But for Shaye Cohen, the recently appointed Littauer Professor of Hebrew Literature and Philosophy in the Department of Near Eastern Languages and Civilizations, the subject of Jewish identity from the first century B.C.E. to the third or fourth century of the Common Era is not only fascinating in itself but has many parallels with the efforts of people in our own pluralistic and secular society to preserve ethnic or religious identities.

“The question of who is a Jew is actually of broader interest because American society is in fact bedeviled by this question, not only who is a Jew, but who is black, who is Native American, who is Chinese, and what do these categories mean, and how do we have a society that claims to be unified on the one hand and on the other celebrates difference?”

Cohen’s colleagues recognize the innovative nature of his work and are delighted that he has joined the department.

“He is widely recognized as one of the leading historians of the period from the Maccabees to the Mishnah – four or five hundred years of Jewish history,” said James Kugel, the Harry Starr Professor of Classical, Modern Jewish and Hebrew Literature and professor of comparative literature. “He asks very provocative questions, like, What was Jewish identity in this period? Can we put our finger on the point when it changed from being a resident of a certain territory and became an adherent of a religion?”

Peter Machinist, the Hancock Professor of Hebrew and Other Oriental Languages, praised Cohen for his familiarity with both classical literature and the difficult, often confusing texts of early rabbinic Judaism.

“The Jewish sources from this period are immense in quantity and very hard to make sense of, but he has mastered them beautifully. But at the same time he’s a first-rate classical scholar, which you need to understand the larger world in which Judaism took shape,” Machinist said.

Cohen’s interest in questions of Jewish identity came about through the intersection of his training as a historian with his own personal concerns as a 20th century Jewish American.

“I am part of the American Jewish community,” he said. “That’s part of who I am, my own self-definition. And American Jews are very much concerned with self-identity – who is a Jew, the future of the community, the boundaries between Jews and gentiles. So at some point about 20 years ago, it occurred to me, gee, these are interesting questions. Wouldn’t it be fun to see how the same questions might have played out in the period of antiquity, the period of my alleged expertise?”

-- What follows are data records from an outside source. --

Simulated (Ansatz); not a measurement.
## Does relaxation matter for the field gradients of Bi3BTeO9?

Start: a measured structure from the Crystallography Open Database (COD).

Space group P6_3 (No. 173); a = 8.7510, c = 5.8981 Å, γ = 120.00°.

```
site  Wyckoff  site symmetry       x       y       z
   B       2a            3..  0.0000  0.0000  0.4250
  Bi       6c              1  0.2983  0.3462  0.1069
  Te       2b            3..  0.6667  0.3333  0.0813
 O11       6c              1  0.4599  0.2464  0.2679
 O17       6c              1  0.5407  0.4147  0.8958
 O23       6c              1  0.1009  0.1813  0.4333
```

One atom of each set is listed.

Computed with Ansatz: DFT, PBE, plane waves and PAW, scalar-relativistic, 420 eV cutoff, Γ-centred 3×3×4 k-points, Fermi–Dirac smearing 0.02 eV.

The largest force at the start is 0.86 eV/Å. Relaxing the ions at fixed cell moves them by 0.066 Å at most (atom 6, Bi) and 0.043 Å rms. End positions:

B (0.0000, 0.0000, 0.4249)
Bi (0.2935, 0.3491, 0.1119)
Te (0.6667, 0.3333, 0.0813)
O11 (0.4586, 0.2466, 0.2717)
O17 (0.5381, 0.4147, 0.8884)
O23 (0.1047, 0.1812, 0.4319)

One result of this project is his book “The Beginnings of Judaism” (University of California Press, 1999), in which Cohen remarks on the parallels between our world and the world in which Jews lived before Rome’s crushing defeat of the Jewish revolt, culminating in the traumatic destruction of the great Temple in Jerusalem in 70 C.E.

Before this defeat, Jews lived under the Pax Romana, in which a multiplicity of faiths were tolerated. The Temple was presided over by a high priest, but he had very little power to compel Jews to worship or to specify how they worshipped. Then as now, participation was voluntary.

Cohen’s book compares texts from this earlier period – the writings of Greco-Jewish writers like Philo and Josephus, the Qumran texts (Dead Sea Scrolls), and the books of the New Testament (written at a time when Christianity was to a large extent a radical offshoot of Judaism) – with later texts like the Mishnah and Tosefta, written chiefly in Aramaic and Hebrew. It was during this later period that the rabbis, through their writings and through their growing influence within the Jewish communities of the early Diaspora, became the dominant force in Jewish life.

“Nowadays we’re living in a post-rabbinic world, after rabbinic hegemony has more or less disappeared, and most Jews do not accept the self-evident truths of rabbinic Judaism and rabbinic norms, while the period of antiquity is pre-rabbinic. The rabbis had not yet achieved hegemony. The rabbinic system had not yet been codified and systematized and institutionalized.”

But where did the rabbis come from and how did they achieve such influence? The question is almost impossible to answer given the fact that virtually no biographical material exists on these individuals who had such a profound effect on the development of the religion. But it is possible to make inferences about the nature of their contribution.

“Rabbinic Judaism and rabbinic texts clearly come from somewhere. They didn’t just begin from scratch around the year 100 or so. They carried forward a legacy of what had been there earlier. But by the same token there is a lot there that’s new. The rabbis are not creating a new Judaism – I think that’s too strong – but they certainly are creating a new Jewish culture.”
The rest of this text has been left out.